Sunny Hundal came to journalism in a very different manner to most. In a world where the established media has been increasingly been trying to move online, Hundal succeeded in creating his own career by effectively using the Internet to build his own platform through blogging. Hundal started blogging at Pickled Politics but is most well-known for the blog Liberal Conspiracy, which became the UK’s most popular left-wing blog under Hundal’s editorship. Since then Hundal has proceeded to write for a number of publications in the print media, including for The Independent, The Guardian, Metro, New Statesman, The Times, and Financial Times.

Hundal explains how he came to blogging and then journalism through online publishing. “I used to run a magazine called Asians in Media that was entirely a web project. It became an online magazine which lots of people in the industry read, because it broke news. I was an unknown then. Online publishing gave me a chance to break out and get noticed – that would have been very difficult five to ten years before that. Blogging was simply an extension of this. I got into it because I saw blogs, at the time, while I was running Asians in Media and saw this fantastic conversation going on.”

Analysing why he started blogging, Hundal identifies his desire to provide a perspective that he thought was missing from most political debates. “I sought to bring to the blogosphere a point of view about progressive Asians with liberal ideas. I thought that voice was missing, so I wanted to bring that to the blogosphere especially, and as a medium; I thought a blog was a good way to do that.”

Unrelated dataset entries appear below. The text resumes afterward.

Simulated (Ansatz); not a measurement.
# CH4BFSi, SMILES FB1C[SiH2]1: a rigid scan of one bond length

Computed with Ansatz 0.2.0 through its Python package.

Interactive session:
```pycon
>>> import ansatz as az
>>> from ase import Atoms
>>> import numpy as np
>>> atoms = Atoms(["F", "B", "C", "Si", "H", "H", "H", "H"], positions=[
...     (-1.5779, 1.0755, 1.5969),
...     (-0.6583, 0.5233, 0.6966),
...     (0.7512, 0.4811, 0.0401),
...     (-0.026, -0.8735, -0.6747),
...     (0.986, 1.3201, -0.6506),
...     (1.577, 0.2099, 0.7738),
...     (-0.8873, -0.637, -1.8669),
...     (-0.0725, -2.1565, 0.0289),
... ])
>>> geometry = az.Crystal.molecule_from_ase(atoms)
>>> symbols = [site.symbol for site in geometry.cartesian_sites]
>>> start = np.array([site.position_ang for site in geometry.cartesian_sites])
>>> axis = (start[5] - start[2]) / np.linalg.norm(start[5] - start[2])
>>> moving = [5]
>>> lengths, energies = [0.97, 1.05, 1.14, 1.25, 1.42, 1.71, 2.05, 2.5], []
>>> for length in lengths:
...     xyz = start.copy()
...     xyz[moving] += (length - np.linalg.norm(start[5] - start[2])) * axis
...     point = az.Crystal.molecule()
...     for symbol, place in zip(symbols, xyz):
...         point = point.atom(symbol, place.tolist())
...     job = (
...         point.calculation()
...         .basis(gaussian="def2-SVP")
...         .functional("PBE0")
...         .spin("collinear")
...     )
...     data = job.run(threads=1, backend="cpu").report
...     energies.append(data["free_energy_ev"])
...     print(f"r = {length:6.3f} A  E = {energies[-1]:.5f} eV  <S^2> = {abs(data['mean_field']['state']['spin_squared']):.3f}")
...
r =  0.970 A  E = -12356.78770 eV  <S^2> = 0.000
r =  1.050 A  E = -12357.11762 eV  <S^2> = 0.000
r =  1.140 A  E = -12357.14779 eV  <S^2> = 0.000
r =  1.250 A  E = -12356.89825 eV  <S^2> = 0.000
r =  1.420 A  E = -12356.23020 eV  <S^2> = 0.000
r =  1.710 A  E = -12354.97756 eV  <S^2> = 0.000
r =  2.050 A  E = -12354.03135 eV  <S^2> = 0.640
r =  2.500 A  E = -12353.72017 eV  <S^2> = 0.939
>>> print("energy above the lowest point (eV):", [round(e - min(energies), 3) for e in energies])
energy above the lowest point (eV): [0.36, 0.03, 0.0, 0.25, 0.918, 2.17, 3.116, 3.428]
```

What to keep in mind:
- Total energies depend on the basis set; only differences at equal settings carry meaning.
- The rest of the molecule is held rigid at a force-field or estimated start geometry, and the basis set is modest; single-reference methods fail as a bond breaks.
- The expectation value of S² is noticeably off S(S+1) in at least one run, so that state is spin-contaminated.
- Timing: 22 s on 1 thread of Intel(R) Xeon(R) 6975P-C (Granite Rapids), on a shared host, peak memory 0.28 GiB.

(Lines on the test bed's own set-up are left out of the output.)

“With Pickled Politics, my first blog, the mission statement was to offer people a more progressive liberal voice from the Asian community and to illustrate that these voices existed even though they were being drowned out by the national media, the ethnic media and politicians themselves.”

When I ask him whether he believes that voice is still missing, he comments, “I certainly think that there is a tendency, especially in the news media, to see Asians as ethnic blocs or as a religious bloc and to assume that religious voices are representatives of voter opinion, when they’re not. Certainly, organisations that have put themselves forward as representing ethnic voices or religious voices, I have felt, were not progressive enough.”

However, Hundal believes it is still not easy to challenge the conservative voices in the media. “I used to get criticism, all the time, for challenging the Muslim Council of Britain, the Hindu Forum of Britain, and the Sikh Federation. We published a manifesto in The Guardian about this, in 2007, saying that these so-called community leaders only speak for themselves and not for the communities they claim to represent. “Having a range of voices out there and allowing those people to tell their own stories is certainly the best way to tackle that.”

By the time of his second blog, Liberal Conspiracy, Hundal had already established a reputation for himself as a distinct voice online. Consequently, when he launched Liberal Conspiracy the aims were far broader. “With Liberal Conspiracy, the mission statement was to offer a hub for left wing opinion, views and campaigning in a way that wasn’t there before. When I launched it in 2007, there certainly wasn’t a place like that – now, there are obviously far more. In those days there were lots of bloggers working in their own spaces. There wasn’t a place people could go to – a collective space. I felt that someone had to create that so I did.”

Hundal has remained true to his roots by continuing to blog, but now also regularly writes for established media outlets. Recently, Hundal has written extensively on India, particularly about violence against women there. He published his first book, India Dishonoured, on this subject in May 2013 as an ebook with Guardian Books, which soon made it into the top five of Amazon’s non-fiction bestseller list. When I ask him, which direction he thinks India will go as its economy continues to develop, he responds “I think that India has a lot more cultural power than it has economic power. The diaspora is spread all over the world and those people are very active in the politics and economics of those countries. I think in that sense, India punches above its weight in some ways even China doesn’t. India is a very proud nation. They have this sense of history and they think that this country is great and always will be great. That’s one of the reasons why, in India, they always see themselves as competing against China, because they want to see the glory days of India becoming one of the world powers again.”

“There is so much corruption there I think it is very difficult. Over the next few decades I think that India will plod along unless something drastically changes – and I don’t see that happening, unfortunately.”

Hundal’s work on India is interesting, because it seems to mark a new direction in his work towards anticipating the world’s emerging news stories and helping to bring them to the fore. Talking to Hundal, it becomes clear that much of his success has come from his ability to anticipate the changing media landscape. However, it still came as a surprise to many in October 2013, when Hundal announced that he was standing down as editor of Liberal Conspiracy to become Journalist in-Residence at Kingston University, as well as to pursue other projects. Reflecting on his decision to become a part time lecturer at Kingston University, he says. “I suppose that it was a natural progression for me. I’ve always been interested in how technology shapes journalism. I’ve become a journalist by using online media to spread my stories. If the internet was not there, I would now not be a journalist.”

“Not enough people appreciate how internet culture can enrich journalism and how you need to understand how internet culture works in order to further that journalism and get more people to read it. You can’t just translate print onto online – it just doesn’t work like that”.

“I only teach part time and I find it very enriching. It is great to be able to help students and say look at what you can do, in a way that you couldn’t twenty years ago.”